A colleague showed up with a thermal camera that attaches to an iOS or Android device. Cost: about 250 USD@2016. His show revived me the interest in trying to remove the IR filter from a (web)camera and see what happens.
I got hold of an old (2004) Creative webcam that works only on WinXP. It is easy to open them up. Not so easy to remove the IR filter: in my attempt I broke the IR filter glass and removed its pieces. The Net is full of tutorials and videos on how to do it, so do your homework and take your time (and wear protective glasses the least!).
Now the camera captures both visible and infrared light. Neat, but not so useful, because you keep getting what looks like over-exposed images with wrong colors.
How to filter the visible spectrum of light? One suggestion online is to use a piece of floppy disk (the magnetic disk inside the plastic, of course). Tried it. Not sure it filters out visible light or it acts as an ND filter (see ND filters in photography). Fail.

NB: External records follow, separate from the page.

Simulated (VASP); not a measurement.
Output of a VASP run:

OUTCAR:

A second test was to use the modified camera at night, without any filter. It might work on passing cars, but its frame rate is so slow that cars are just a glob of light caused by long exposure. Fail.
I haven't tried to cover the lens with an old photographic film, the fully exposed frame which is dark. Maybe something will come up.
In any case I think the webcam sensitivity is too low to detect temperature variations at "human" levels, like heat/cold areas of a laptop or an electronic circuit, which would be my main usage at the present time.